Channel 4 attacked over insulting advert shot on Brutalist housing estate

News: residents of a Brutalist housing development in London have persuaded Channel 4 to screen a home-made version of the broadcaster’s ident after a lengthy campaign against its “inaccurate” portrayal of life on the estate.

The offending ident is used by Channel 4 as programs are introduced and depicts a desolate concrete urban environment strewn with rubbish, washing lines and satellite dishes.

“The ident includes embellishments such as bin bags, discarded shopping trolleys and graffiti — all added in post production,” explained community worker Charlotte Benstead. “The Aylesbury has had a long and undeserved reputation. Channel 4 is just emphasising the negatives.”

“It’s a bad thing,” Benstead added. “It points a finger at anyone living on a 1970’s estate and makes a statement about how people there live.”

Channel 4 attacked over insulting advert shot on Brutalist housing estate
Still from the original Channel 4 ident

Attention has focused on the ten-year-old ident following a recent campaign by tenants to force it off the air. As part of the battle, Aylesbury’s residents teamed up with filmmaker Nick Street to create a new version of Channel 4’s original.

“Residents are fed up with seeing their homes on Channel 4 shown to be dirty and messy,” said Benstead. “We wanted to remake it showing how the estate really is.”

Following continued pressure from the community and widespread media coverage, Channel 4 has offered to showcase the community’s version “based on liking the creative, not on a belief that the original is wrong and needs to be replaced.”

Channel 4 attacked over insulting advert shot on Brutalist housing estate
Still from the original Channel 4 ident

Channel 4 refutes all claims that they have created negative perceptions of the community and vows to continue broadcasting the ident.

In an email to campaign organisers, Channel 4’s Charlie Palmer stated that the ident is “a conceptual creative which doesn’t claim to represent a specific place and is never identified as the Aylesbury estate.”

Channel 4 will broadcast the ident created by Nick Street on Friday 14 March at 9pm after it’s introduced by an announcer. Residents have been promised a preview of the script but are yet to see it.

The Aylesbury estate was designed in 1963 to house 10,000 people in response to the chronic housing shortage of the day by Austrian architect Hans Peter Trenton. The project was the largest, most ambitious postwar public housing scheme in Europe at the time.

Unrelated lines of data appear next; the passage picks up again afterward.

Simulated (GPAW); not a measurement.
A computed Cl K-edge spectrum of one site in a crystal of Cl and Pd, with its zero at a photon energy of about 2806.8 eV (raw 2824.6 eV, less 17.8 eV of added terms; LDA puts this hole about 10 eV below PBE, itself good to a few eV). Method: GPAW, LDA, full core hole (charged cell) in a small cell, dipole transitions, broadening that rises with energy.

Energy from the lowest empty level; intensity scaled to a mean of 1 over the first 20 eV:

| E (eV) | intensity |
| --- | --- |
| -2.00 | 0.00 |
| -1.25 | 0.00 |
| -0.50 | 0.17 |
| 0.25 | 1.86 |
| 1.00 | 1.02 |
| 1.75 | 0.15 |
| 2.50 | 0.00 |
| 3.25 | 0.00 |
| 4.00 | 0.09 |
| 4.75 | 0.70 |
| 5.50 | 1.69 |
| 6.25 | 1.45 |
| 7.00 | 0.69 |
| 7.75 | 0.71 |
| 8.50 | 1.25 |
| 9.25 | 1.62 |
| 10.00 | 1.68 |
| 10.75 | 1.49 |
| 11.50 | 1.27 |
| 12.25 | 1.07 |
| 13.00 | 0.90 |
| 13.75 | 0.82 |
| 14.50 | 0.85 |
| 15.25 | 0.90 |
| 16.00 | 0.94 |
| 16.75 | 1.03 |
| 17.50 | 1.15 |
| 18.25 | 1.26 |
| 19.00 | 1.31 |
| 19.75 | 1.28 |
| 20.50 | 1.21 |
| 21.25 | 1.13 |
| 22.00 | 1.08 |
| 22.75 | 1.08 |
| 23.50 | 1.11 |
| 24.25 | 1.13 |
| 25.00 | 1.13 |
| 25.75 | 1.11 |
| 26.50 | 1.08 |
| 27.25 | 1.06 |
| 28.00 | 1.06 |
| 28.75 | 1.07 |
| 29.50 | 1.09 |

In 1971 the first tenants moved in and the estate’s architecture quickly came under attack. As architect and city planner Oscar Newman toured the estate for BBC’s Horizon program in 1974, his conclusion was that modern architecture actually encouraged people to commit crime.

Victim of cost-cutting and poor construction, the Aylesbury became emblematic of the shortcomings of postwar public housing and a byword for crime and poverty. Incoming prime minister Tony Blair used the Aylesbury estate in 1997 to deliver a message that there would be “no more forgotten people” in Britain. Despite the setbacks, in 2001 the majority of residents voted against its demolition.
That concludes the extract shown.